My understanding is that the usual kabuki ticket gets you into a series of back-to-back shows that last some number of hours. I didn't want to commit the time or the money to such a ticket, nor do I have any idea how to get one.
Luckily the theater offers "one show" tickets for those short on cash or deficient on attention. We had to wait in line for about an hour and pay maybe $15, and we were in business. For another 4 bucks, we each rented earphones that gave a loose English translation of the show itself, along with other little historical tidbits or facts about the actors.
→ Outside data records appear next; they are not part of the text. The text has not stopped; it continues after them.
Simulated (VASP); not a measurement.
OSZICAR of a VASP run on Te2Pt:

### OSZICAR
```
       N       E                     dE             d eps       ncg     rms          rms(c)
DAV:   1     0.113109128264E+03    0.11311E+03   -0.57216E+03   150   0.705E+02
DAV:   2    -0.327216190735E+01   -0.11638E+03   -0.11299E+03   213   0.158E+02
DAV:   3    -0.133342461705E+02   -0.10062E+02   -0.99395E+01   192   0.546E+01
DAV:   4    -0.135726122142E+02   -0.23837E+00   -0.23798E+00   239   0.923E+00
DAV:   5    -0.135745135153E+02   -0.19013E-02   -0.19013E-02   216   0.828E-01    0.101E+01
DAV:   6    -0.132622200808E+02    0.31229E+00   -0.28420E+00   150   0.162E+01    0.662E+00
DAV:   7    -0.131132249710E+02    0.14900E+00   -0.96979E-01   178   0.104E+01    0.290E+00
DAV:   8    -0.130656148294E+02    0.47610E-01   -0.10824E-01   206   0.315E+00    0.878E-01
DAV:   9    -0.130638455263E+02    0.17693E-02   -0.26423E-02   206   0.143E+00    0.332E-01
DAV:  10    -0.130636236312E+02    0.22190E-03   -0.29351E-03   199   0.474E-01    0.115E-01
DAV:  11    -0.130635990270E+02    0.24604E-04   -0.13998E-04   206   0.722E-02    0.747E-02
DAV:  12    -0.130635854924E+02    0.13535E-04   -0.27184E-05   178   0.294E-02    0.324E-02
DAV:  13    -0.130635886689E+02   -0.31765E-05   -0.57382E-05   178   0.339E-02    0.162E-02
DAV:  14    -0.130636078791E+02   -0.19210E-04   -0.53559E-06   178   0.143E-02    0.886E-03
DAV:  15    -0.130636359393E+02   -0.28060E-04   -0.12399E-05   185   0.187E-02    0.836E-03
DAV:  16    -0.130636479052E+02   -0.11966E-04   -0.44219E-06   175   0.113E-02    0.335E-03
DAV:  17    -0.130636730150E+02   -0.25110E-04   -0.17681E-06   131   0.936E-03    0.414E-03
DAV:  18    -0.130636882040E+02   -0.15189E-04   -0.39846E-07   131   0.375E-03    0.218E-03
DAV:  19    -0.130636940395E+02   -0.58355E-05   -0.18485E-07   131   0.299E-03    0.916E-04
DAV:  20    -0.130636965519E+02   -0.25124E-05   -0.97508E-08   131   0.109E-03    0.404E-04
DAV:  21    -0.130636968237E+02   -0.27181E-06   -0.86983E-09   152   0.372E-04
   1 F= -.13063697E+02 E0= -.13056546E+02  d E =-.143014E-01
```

We walked up several staircases to the fourth floor of the theater, and once on the other side of the door... "standing room only" said a theater worker without emotion. In their defense, there were seats available but they were all currently occupied, but its strange that I don't recall that being mentioned when I handed them my cash. So in addition to the one official intermission we took some little breaks of our own during the multiple hour long show, to keep our legs from snapping in half.
The "one show" ticket ended up covering two smaller shows. I really wish that they would have let me take some video of everything, or at least sold a DVD somewhere. Both of the shows were really cool and I can't possibly describe them fully in my own words... shame.
The first show was a dance performance supposedly from the Edo period. Two men in bright blue outfits danced in the street while they made something called awamochi, a cake of rice that is pounded with a hammer until it becomes one thick and sticky mass. Their faces were painted in a typical kabuki-looking way, super white with bright red around the eyes... maybe some additional red around the mouth area. The dance itself was awesome, and I realized what a good purchase the earphones were... sometimes these guys were acting out things that I never would have guessed in a million. They were accompanied by a maybe ten person band on the far left of the stage. Vocals, shamisen, maybe a drum or two.
The next show was a bit of a disappointment to me. Rather than the flamboyant costumes and the crazy expressions of a huge kabuki show that I was expecting, we were presented with what seemed to me to be a usual play, set around the time when the US forced Japan to open its doors to the outside world. The setting was a geisha house in a city whose name I don't recall. A geisha killed herself out of loneliness, unknowingly right before she was about to be purchased by an American. Although the two events were unconnected, her friend geisha invented a whole story about how the girl had killed herself rather than be touched by a foreigner, in order to make money from the nationalist samurai still roaming the city.
As an American I wasn't really bothered by the subject matter, I found it a very interesting look into a period in Japanese history that I have read about several times. The part that hurt me the worst was the Japanese guy who played the American. I felt like he was an awkward ass in an over-the-top fashion, perhaps to make it obvious why he didn't belong in polite Japanese society. And his English.... it was so awful. His accent was grating. At one point he and a Japanese store owner were attempting to communicate, and it just made me cringe. The store owner's purposefully bad language skills weren't that much worse than the guy who was supposed to be native. I don't know. Maybe I was still mad that I was standing for hours to see something that wasn't even kabuki, but it bothered me a bit.
Once that awful English speaker was gone the play was quite interesting, and ended with the lying geisha finally getting caught in her lie years later. This was my first time seeing a real kabuki act, and this place is one of the premier kabuki stages in the country. Very cool.